Categories
Developing & Application Integration

Next-Level S3 Notifications With EventBridge

In this post I will use AWS managed services to enhance my S3 user experience with custom EventBridge notifications that are low cost, quick to set up and perform well at scale.

Table of Contents

Introduction

I’ve been restoring some S3 Glacier Flexible Retrieval objects lately. I use bulk retrievals to reduce costs – these finish within 5–12 hours. However, on a couple of occasions I’ve totally forgotten about them and almost missed the download deadline!
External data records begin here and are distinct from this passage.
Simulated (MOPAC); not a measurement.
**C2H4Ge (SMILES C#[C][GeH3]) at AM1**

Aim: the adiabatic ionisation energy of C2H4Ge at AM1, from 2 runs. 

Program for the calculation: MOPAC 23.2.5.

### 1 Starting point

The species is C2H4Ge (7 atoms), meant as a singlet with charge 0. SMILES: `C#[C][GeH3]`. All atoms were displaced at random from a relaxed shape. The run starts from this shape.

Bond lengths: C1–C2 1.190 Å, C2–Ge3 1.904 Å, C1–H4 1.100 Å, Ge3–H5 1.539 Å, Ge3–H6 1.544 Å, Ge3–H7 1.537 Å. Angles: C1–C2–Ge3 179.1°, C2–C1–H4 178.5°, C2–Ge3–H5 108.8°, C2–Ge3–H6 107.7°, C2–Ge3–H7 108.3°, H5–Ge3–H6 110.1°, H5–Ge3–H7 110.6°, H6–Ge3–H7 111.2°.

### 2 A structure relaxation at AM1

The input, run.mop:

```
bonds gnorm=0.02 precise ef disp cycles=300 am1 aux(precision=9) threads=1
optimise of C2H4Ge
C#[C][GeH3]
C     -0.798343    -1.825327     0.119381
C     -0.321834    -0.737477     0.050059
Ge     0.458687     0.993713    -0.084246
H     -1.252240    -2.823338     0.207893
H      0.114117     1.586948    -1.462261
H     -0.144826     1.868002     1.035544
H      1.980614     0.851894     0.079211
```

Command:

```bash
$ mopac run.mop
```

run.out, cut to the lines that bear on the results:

Having recently set up some alerting, I decided to make a similar setup that will trigger emails at key points in the retrieval process, using the following AWS services:

  • S3 for holding the objects and managing the retrieval process
  • EventBridge for receiving events from S3 and looking for patterns
  • SNS for sending notifications to me

The end result will look like this:

Let’s start with SNS.

SNS: The Notifier

I went into detail about Amazon Simple Notification Service (SNS) in my last post about making some security alerts so feel free to read that if some SNS terms are unfamiliar.

Here I want SNS to send me emails, so I start by making a new standard topic called s3-object-restore. I then create a new subscription with an email endpoint and link it to my new topic.

This completes my SNS setup. Next I need to make some changes to one of my S3 buckets.

S3: The Storage

Amazon S3 stores objects in buckets. The properties of a bucket can be customised to complement its intended purpose. For example, the Default Encryption property forces encryption on buckets containing sensitive objects. The Bucket Versioning property protects objects from accidental changes and deletes.

Here I’m interested in the Event Notifications property. This property sends notifications when certain events occur in the bucket. Examples of S3 events include uploads, deletes and, importantly for this use case, restore requests.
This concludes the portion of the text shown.